Performing a concerto has long been regarded as the highest test of a string player's musical prowess. But what exactly do they prove, asks Toby Deller
The conventional view is that playing a concerto is an especially notable moment in a musician’s life. To be invited to perform with an orchestra is a mark of recognition, proof in itself of one’s tremendous musicianship. After all, the most prestigious music competitions almost invariably choose their winners after a final concerto round.
I wonder why competition organisers haven’t found a way to reverse this format: why not put the concerto round at the start? (Either that or devise a competition devoted solely to concertos, on the grounds that concerto playing is a sport in itself.) After all, I’ve heard it said that concertos are easier to perform than sonatas, because they demand less personal and emotional input from their performers.
It is true that concertos present certain challenges: technically they are often very difficult. But above all, performing one well involves overcoming these obstacles (which can of course exist in smaller-scale works too) at a level of high intensity, often at a loud dynamic, sacrificing musical delicacy for broad gestures while being buffeted by a comparatively vast orchestral sound. And that surely limits performers’ ability to express themselves fully, in a way that other modes of performance do not. If this is the case, a concerto cannot be the most appropriate way of assessing a performer’s musicianship.
This isn’t meant to be an attack on competitions; nor is it supposed to be an attack on concertos. But I want to suggest that, as string players and aficionados of string playing, we might sometimes give concertos an undue significance in our appreciation of the art.
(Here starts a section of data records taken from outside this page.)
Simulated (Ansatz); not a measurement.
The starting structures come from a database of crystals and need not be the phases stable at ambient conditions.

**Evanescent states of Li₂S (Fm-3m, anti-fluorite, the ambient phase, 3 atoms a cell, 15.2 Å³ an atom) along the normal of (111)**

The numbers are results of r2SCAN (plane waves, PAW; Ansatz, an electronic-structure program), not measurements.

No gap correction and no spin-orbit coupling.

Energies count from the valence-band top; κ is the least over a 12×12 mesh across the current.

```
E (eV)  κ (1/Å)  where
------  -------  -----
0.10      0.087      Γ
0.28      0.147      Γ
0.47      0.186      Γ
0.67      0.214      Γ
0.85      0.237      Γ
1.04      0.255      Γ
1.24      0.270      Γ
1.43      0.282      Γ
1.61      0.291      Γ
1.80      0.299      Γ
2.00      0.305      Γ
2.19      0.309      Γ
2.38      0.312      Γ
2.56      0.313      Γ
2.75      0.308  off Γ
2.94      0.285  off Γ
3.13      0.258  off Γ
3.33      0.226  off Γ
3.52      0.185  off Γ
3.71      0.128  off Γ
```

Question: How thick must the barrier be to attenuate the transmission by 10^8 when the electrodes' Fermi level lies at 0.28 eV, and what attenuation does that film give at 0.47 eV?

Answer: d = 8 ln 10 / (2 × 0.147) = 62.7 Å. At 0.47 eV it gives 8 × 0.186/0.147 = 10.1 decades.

For economical and logistical reasons, opportunities to perform concertos are rare at any level. This inevitably raises their apparent desirability. Consequently, as players we dream a great many dreams about them, hankering after the opportunity to play any concerto at all, even if it means playing a piece we don’t particularly like or connect with. It’s hard to imagine that your regular, everyday musician – myself as much as anyone else – would turn down an offer to perform a certain piece with an orchestra because they would rather play something else. But would a fine artist, expert in closely observed miniatures, go against the grain and choose to paint a mural? Would we, the viewers, expect them to? And more to the point, are they going to think that the mural is a greater medium of expression than their usual exquisite style?
The comparison is merely illustrative, of course – painting is a solitary activity in a way that music is not always, and the creative choices open to the two types of artist are different. For instance, collaboration is a vital part of music making for the vast majority of musicians, and concertos offer the prospect of collaborating in a very particular way. Having said that, and leaving aside the question of just how creatively collaborative the concerto experience generally ends up being, it’s worth questioning our motives. How much is the desire to play concertos about collaboration, and how much is it about personal validation and trying to stand out from the crowd?
If ego is not a factor in our urge to play concertos, why do the vast majority of concertos feature only one soloist? Why have we not turned away from that model of instrumental solo writing and explored other possibilities, like those for multiple combinations of solo instruments by Bach in his Brandenburg Concertos, to a greater extent than we have? That approach might bring the less-favoured instruments into the limelight in a tradition that has favoured the violin and piano, and the cello only recently, over any other.
One argument in favour of the concerto form is that it can be used to give the so-called ‘Cinderella’ instruments – the double bass, for example – an all-too-rare moment of attention at the musicians’ ball. No one should want to begrudge them that, of course. But it’s as well to remember that, however benign their motives, the soloist is still showing off. That is why rule number one of orchestral life after music college, or even during it, is that you don’t play snippets of concertos in band rooms before concerts or on stage while your colleagues are warming up. Nobody will be impressed – they will just think you’re bragging.